The Red Sox were a disaster Tuesday night, but that's par for the course. More interesting (and encouraging) by far was the game Henry Owens had on the mound.

Jim McIsaac/Getty Images

The Red Sox lost to the Yankees tonight, 13-3. It's a complete disaster of a score. A hilarious beatdown that drives home the disparity between the two clubs this year and should be soul-crushing even in a year where all is lost and the only thing a win does is hurt draft position.

And yet, it doesn't seem so bad.

The reason for the positive attitude lies in the start from Henry Owens. Statistically speaking, it wasn't great. Three earned runs in five-plus innings is nothing to write home about. But man, if you needed to see how exactly Henry Owens would get major league hitters out, consider yourself informed.

Really, the first at bat of the game was a nice example. After running the count to two strikes with fastballs, Owens threw Jacoby a slider that might be described as devastating. Ellsbury went chasing, and was made to look foolish for his efforts, striking out on a pitch he had no chance against.

That the Yankees proceeded to put up a run on Owens in the first shouldn't really have diminished that at bat any. They scored on a couple ground balls that got through and a walk of Alex Rodriguez that was more out of caution than an inability to find the zone.

Owens did not crumble when faced with adversity, however. Instead, he kind of went nuts. After yet another ground ball found its way through for a leadoff hit in the single, Owens proceeded to retire the next 12 straight batters he faced. He was clearly a pitcher making his debut. There were a lot of those balls sailing high, not unlike what we saw from Brian Johnson in his debut. The classic mark of a pitcher running high on adrenaline in a big game.

But what he lacked in control he made up for in sheer stuff. Owens was throwing all four of his pitches, and left the Yankees guessing. Lefties, especially, seemed completely incapable of picking up on Owens and his offerings, producing more swings like Ellsbury's in the first. It was a nasty display from the young lefty, and left New York with just those four early baserunners through the end of the fifth, with Owens even managing to corral a high pitch count.
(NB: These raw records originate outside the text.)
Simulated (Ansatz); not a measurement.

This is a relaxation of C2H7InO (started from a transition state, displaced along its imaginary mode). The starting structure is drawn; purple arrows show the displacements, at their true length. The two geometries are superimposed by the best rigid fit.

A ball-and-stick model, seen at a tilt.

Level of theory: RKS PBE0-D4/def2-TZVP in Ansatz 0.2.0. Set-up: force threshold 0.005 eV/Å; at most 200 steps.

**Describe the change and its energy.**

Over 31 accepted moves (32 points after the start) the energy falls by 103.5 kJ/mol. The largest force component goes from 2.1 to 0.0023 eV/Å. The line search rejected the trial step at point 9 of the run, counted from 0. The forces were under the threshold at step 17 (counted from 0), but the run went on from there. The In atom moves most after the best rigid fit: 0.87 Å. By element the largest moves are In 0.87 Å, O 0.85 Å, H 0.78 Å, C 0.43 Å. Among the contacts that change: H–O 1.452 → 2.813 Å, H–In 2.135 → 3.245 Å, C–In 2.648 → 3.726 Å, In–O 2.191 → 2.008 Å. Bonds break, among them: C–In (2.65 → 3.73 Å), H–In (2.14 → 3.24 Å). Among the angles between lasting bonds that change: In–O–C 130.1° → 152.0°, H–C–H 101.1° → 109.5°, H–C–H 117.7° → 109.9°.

In the end, it wasn't even a bad pitch that proved his undoing. After giving up a leadoff single to Chris Young in the sixth to break the streak of 12 straight retired, Owens buried a 2-2 changeup down and out of the zone to Alex Rodriguez. Rodriguez swung at what seemed like a clear ball, but as it happens, he's quite the capable hitter, and sometimes good hitters will crush good pitches. Rodriguez came up just shy of a homer to left-center field, ending Owens' night with two men in scoring position and no outs in the sixth.

That's where the bullpen came in. And that's where the game was lost in dramatic fashion. All told, between Robbie Ross Jr., Jean Machi, Craig Breslow, and Alexi Ogando, the Sox bullpen surrendered more runs than they recorded outs. I'm guessing nobody really wants the blow-by-blow there. Suffice it to say it was a tour-de-force of bad pitching from a unit that will not survive the offseason if this team wants to have any chance in 2016. Given that, their performances in these pointless months are so much filler to pad the innings that more interesting, important players cannot.

Players like Henry Owens, who looked quite good tonight. Make that your takeaway from this game, because there's little enough reason to remember anything else happening right now.